It's hard to find a meal as deeply satisfying as the ultimate meat sauce. There’s lots of flexibility in this dish, and like a basic tomato sauce recipe, everybody and their mother thinks they have the very, very best and only true version. My version is the sort of "carnivores dream" sauce that we'd savor at Sunday evening dinner either at my folks' home on Capitol Hill or my grandparents home in North Tacoma. A meatball with a bowl of sauce and a slice of bread just barely tied me over until dinner.
- Start with your favorite tomato sauce. Mine is based on the following for 1 lb. of pasta: sauté until translucent 1 medium yellow onion finely chopped, 5-6 minced garlic cloves, and about 1/4 cup olive oil. Now for the canned tomatoes; lots of discussion surrounds the very best brands, but I’ll spare you today! I use two 28-ounce cans for a non-meat sauce and 3 for a meat sauce. Drain the liquid if it appears more like water than tomato juice. Puree the fruit and add to the onion/garlic base. Add your herbs and spices: I like bay leaf with meat, a little red pepper and salt, sometimes oregano (I prefer oregano with my non-meat version), and a big handful of chopped parsley to add at the end. Now for the meat!
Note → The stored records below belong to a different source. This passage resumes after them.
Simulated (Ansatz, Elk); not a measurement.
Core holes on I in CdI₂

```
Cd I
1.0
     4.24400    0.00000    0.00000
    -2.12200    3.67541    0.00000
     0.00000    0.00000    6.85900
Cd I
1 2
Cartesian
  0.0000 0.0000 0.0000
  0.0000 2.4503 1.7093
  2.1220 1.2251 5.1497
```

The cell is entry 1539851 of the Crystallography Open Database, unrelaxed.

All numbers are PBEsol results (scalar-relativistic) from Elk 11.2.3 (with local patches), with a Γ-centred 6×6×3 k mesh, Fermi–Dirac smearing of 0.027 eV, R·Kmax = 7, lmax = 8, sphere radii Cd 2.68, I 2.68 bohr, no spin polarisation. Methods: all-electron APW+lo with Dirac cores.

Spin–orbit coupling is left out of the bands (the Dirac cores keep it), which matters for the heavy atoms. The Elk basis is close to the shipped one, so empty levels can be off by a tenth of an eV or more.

- Meatballs are always a favorite (Casa Fiore, March 2005, A Meatball—By Convention! Let me know if you’d like a copy!) Prepare and set aside. Then, brown some or all of the following, as each will impart it’s own character to this deep, rich, and complex sauce: sweet and hot sausage; some cuts of pork and beef and even lamb, like ribs, neck bones, and chuck roast; homemade bracciole, or rolled and stuffed flank steak; you can even try rabbit or wild game. Want the ultimate stroke? Try NY Italian specialties! Sausages and pork skin rolled and stuffed with prosciutto and grated cheese often bobbed away for hours in our pot. Contact our favorite sources for your own personal shipment: A & S Pork Store on 86th Street in Brooklyn, 718.238.6030 (I pray it still exists...) or my cousin's place, Fortunato’s in New Jersey, 732.262.7999.
- Add the browned meats to the sauce and let simmer on low for hours—2-3 hours minimum. Halfway through, do as I used to do, and ladle out a bowl full of sauce and a meatball, grab a piece of bread, and make sure everything is going alright. Boil your pasta—either dry or fresh pasta is great. Plate and serve with grated pecorino or parmigiano cheese. Enjoy with a bold Italian red like Barolo, Barbaresco, or Brunello.